The Renewable Energy Target review lead by climate skeptic Dick Warburton has recommended changes that would effectively arrest renewable energy development in Australia. While the grandfathering option in the recommendation should provide some security for existing investments (assuming it is adopted), there is nothing to support further large scale developments. We are disappointed that the government seems to be deliberately ignoring the global trend whereby nations are reducing their emission intensity from power generation to address climate change. Support for this trend also comes from the added benefit that it also improves local air quality.

North America Headlines

AEI Assessment

The policy debate around shale oil and gas continues to swing towards the moderates and away from the critics. The growing realisation of its transformational impact on the economy has broadened its appeal as it seems to hold the promise of jobs, prosperity and energy security. As a result we have raised our assessment for oil to Positive.

Renewable energy support policy continues to slide but the cost of solar and wind has fallen so dramatically that financial supports are becoming decreasingly important. As noted above rooftop solar and large scale wind are now competitive in conventional energy markets. Even after deducting the benefits of various subsidies, the economics are not so drastically affected as to completely negate renewable energy’s competitive position. Scale in both technologies and sensible policy support (like California’s decision to make rooftop solar installations less bureaucratic), continues to drive cost down making renewables so close to being strongly competitive against conventional energy on an unsubsidised basis.

The EPA is signalling its strong desire to continue to improve air quality by all means possible with FutureGen now able to proceed to construction and the department’s finding that ozone levels still too high.

Europe Headlines

AEI Assessment

The next major policy development for the EU is their 2030 targets. Preliminary discussions continue to suggest efficiency and renewable targets will only be binding at the EU level and not at the country level. Given the ongoing divergence in energy policy amongst member states (Poland versus everyone else essentially), this seems to be a reasonable compromise as it recognises that some countries are more willing than others to migrate to higher levels of renewable energy and take responsibility for their contribution to climate change. Countries have exceeded EU targets in the past so an aggregate target does make sense as long as there are not too many other countries looking to get a free ride. Making the efficiency target non-binding is disappointing though as these are easily the most direct and least difficult technologically to reduce a nation’s energy intensity.

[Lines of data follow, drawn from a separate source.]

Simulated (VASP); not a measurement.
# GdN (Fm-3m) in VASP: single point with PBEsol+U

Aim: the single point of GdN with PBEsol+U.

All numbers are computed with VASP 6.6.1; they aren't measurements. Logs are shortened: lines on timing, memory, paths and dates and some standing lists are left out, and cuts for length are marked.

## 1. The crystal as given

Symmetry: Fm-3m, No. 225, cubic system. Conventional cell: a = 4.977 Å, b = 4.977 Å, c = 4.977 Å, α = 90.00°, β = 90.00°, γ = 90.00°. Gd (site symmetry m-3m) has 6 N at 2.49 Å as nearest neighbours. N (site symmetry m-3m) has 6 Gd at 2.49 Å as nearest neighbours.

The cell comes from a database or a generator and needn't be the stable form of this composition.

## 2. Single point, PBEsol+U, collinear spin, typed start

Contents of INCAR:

A political resolution in the Ukraine, at the time of publication, appears to be in the making which will substantially reduce the political risk in this region.

China Headlines

AEI Assessment

It is becoming abundantly clear that China has recognised that business-as-usual will further aggravate the economic, societal and environmental imbalances in the country. Bringing forward its national carbon trading market and the move away from solely using GDP as a measure of success is tacit recognition by the government that externalities cannot be ignored forever. This will continue to put downward pressure on energy intensive, high emission industries.

Japan Headlines

AEI Assessment

Japan’s version of President Obama’s “all of the above” energy policy is best demonstrated by the expansion of solar power over the past two years. Over this time, Japan has approved an astonishing 65 gigawatts of new solar projects which actually exceeds Australia’s entire installed base of all forms of generation. The comment made by the Minister of Environment hardly seems necessary but is an important recognition by the government of the role of renewable energy in the energy mix. Yuko Obuchi appointment as the first female Trade and Industry Minister is hoped to appeal to the broader electorate as a recent Nikkei newspaper poll found 65% of female respondents opposed restarting Japan’s nuclear fleet.

Global Headlines

AEI Assessment

Momentum is building for an energy transformation in India and Africa. The deployment of solar cellphone towers in India is significant because it was needed to address the lack of dependable power in the area. This is a reflection of the larger problem facing the developing world where a centralised grid strategy has failed to lift nations out of energy poverty. Building a distributed energy grid around where energy is consumed instead of where resources are located is expected to be a fundamental principle in grid deployment in the developing world.